Friday, June 19, 2015

Notes on the emergent western Balkan route of migrants


The Guardian was one news source of more than a few to report on Hungary's plans to build a fence along its border with Serbia to keep out migrants coming from Serbia.

Hungary has ordered the closure of the EU country’s border with Serbia and the construction of a fence along the frontier to keep out migrants, the foreign minister said.

“The Hungarian government has instructed the interior ministry to physically close the border with Serbia,” Péter Szijjártó told reporters on Wednesday.

He said the ministry had been ordered to “begin preparation work for a four-metre-high fence along the length of Hungary’s 175km [110-mile] border with Serbia.”

[. . .]

Serbia is not yet a member of the European Union, though it has started accession talks, while Hungary is part of the European Union’s passport-free Schengen zone. This means that, once in Hungary, migrants can easily travel onwards to other countries in the zone.

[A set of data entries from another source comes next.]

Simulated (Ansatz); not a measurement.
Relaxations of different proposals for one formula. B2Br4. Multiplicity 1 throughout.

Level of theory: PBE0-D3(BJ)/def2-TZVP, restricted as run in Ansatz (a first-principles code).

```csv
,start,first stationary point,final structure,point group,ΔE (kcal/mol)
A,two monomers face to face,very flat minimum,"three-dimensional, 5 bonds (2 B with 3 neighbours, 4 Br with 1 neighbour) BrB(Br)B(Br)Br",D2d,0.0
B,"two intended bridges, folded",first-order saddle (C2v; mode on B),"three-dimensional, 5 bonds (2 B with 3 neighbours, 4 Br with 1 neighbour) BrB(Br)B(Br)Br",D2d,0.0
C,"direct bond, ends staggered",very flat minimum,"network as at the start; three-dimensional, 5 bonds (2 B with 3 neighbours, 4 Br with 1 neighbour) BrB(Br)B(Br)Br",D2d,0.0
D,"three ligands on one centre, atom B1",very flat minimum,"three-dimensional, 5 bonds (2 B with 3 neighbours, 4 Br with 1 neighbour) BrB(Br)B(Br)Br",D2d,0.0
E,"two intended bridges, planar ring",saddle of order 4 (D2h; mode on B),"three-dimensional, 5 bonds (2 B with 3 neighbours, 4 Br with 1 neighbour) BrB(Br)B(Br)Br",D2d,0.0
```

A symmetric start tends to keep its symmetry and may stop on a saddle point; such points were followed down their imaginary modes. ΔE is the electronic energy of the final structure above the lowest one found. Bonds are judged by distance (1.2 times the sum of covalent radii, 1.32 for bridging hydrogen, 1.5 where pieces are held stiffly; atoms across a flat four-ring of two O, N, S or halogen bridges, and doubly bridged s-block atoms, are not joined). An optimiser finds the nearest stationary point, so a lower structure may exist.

Last year, Hungary received more migrants per capita than any other EU country apart from Sweden, with the number shooting up to almost 43,000 people from just 2,000 in 2012.


These migrants, it should be noted, are not migrants from Serbia. Substantial numbers of Serbians have moved north into Hungary, ethnic Hungarians from the Serbian border province of Vojvodina and otherwise, but their migration is not as politically controversial as others'. Most of these migrants, rather, are coming from outside of Europe, making use of a land corridor stretching from the Greek border to the Hungarian to try to get into the Schengen zone.

The western Balkans route has become prominent only recently, a consequence of other routes becoming more difficult and perhaps also of new regional crises in the eastern Mediterranean. Data from Frontex notes the surge.

The irregular migration trends in the Western Balkans region underwent rapid changes following the introduction of visa-free travel within the European Union. In just four years, the region transitioned from being largely a source country for irregular migration to mostly a transit area of irregular migrants from Greece.

In 2012, nationals from the Western Balkans were increasingly found abusing various forms of legal travel, detected either during border checks or while already in the European Union. The misuse of international protection provisions in Member States and Schengen Associated Countries was by far the most prevalent. In 2012, there were almost 33 000 asylum applications submitted by citizens of the five newly visa-exempt Western Balkan countries (Albania, Bosnia and Herzegovina, Montenegro, Serbia and former Yugoslav Republic of Macedonia), or 53% more than in 2011. The number was the highest since the introduction of visa–free travel in the region and accounted for 12% of the total number of asylum applications in the European Union. Other abuses of legal travel channels were linked to overstay in the European Union. More precisely, there were roughly a fifth more detections of Western Balkans’ nationals illegally staying in Member States countries – this group included mainly Kosovars, Serbs and Albanians. The latter group was also the most commonly detected nationality using document fraud to illegally enter the European Union/Schengen area from a third country in 2012. Almost one fifth of all detections were linked to the Albanian nationality, largely using counterfeit entry/exit stamps intended to hide overstay.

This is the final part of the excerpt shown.